Why discounts don’t work
Written by Julia Bickerstaff // February 14, 2012 // Daily Juice // No comments
Listening to the radio yesterday all six adverts in the commercial break immediately prior to the news offered some form of discount. 20% off! 30 % off! 50% off!
So it’s no surprise then that we small business owners think that discounting is a good thing. After all if everyone else is doing it must work, right?
Wrong.
Rather than being a shortcut to a successful business, discounting is a shortcut to no-business.
Here, with a bit of help from some maths, is why:
Imagine you sell shoes. The shoes cost $50 a pair to buy and you sell them for $100 (a mark up of 100%.)
In week 1 you sold 10 pairs so you made revenue of $1,000 (10*$100) and a profit of $500 (10* $50).
While you’re happy to have sold 10 pairs you really need to make more money so you decide to cut the price of the shoes in the hope that you will sell more and make a bigger profit.
In week 2 you offer a 20% discount and sell the shoes for $80 (80% of $100). Each pair will now earn you a profit of $30 ($80-$50).
With not too much extra effort you sell 15 pairs of shoes – 50% more than the week before. You’re delighted.
But then you do the maths. 15 pairs of shoes has earned you a profit of $450 (15*$30) which is $50 less than the $500 you earned the week before. You’ve gone backwards not forwards
Hmmm
You really need to earn $1,000 per week. So you decide in week 3 to discount the shoes by a further 10% and sell them for $70 a pair. This will earn you a profit of just $20 per pair but you hope that the shoes will just walk off the shelves at that price
Then you do the maths and realise that you are going to have to sell 50 pairs of shoes to earn $1,000.
You usually sell 10 pairs a week so 50 pairs is the equivalent of 5 weeks worth of customers. You realise that there’s no way that 50 customers are just going to swing by and purchase shoes. Nope. You’re going to have to do some extra advertising.
So you put together some marketing stuff that you hope will be good enough to attract 50 new customers. It cost you $100 to put together so now, groan, you have to cover the cost of that as well. That’s another five pairs of shoes to sell.

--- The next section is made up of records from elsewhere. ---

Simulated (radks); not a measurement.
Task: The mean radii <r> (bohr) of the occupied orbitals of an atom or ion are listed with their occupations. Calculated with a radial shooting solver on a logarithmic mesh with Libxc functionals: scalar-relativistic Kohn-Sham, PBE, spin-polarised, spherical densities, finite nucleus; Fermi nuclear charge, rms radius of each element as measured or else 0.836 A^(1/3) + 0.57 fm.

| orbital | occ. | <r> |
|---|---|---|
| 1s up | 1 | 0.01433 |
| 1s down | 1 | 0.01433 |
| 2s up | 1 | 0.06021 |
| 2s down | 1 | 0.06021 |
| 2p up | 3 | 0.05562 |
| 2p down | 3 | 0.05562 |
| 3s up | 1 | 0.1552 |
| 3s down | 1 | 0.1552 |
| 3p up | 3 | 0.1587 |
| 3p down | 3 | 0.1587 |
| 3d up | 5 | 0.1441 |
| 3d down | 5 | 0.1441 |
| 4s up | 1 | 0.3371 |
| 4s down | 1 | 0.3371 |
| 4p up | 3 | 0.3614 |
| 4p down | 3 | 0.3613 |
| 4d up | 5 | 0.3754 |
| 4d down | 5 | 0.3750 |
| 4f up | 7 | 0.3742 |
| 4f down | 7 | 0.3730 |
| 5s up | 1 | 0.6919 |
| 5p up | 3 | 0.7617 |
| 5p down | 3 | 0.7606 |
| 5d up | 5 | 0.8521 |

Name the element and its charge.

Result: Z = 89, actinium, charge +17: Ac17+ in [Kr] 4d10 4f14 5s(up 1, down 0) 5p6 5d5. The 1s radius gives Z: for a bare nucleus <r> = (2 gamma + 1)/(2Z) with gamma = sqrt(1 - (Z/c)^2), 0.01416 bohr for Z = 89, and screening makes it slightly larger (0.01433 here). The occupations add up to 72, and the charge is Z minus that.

You hold your breath until the end of week 3. The shoes are on sale at $70 per pair, the store is busy and the till is ringing.
Sunday night you add up the takings. There’s $1750 in the till. That means you sold a massive 25 pairs of shoes.
It’s good, but it’s not good enough!
The profit on the shoes is $500 (25* $20) which is, yes, right back where you started in week 1 when you sold 10 pairs at full price.
Except you didn’t even make $500 in week 3. Remember you had to pay $100 to attract the extra customers. You actually made just $400.
So at the end of your discounting experiment you sold your shoes at a 30% off, sold 150% more than in a usual week, and you earned less money.
That’s why discounts don’t work.
Yes, there are occasions when discounts work, and if you are overstocked and need to get rid of stuff at any price, discounting will get it moving.
But before you embark on any discounting strategy, do the maths.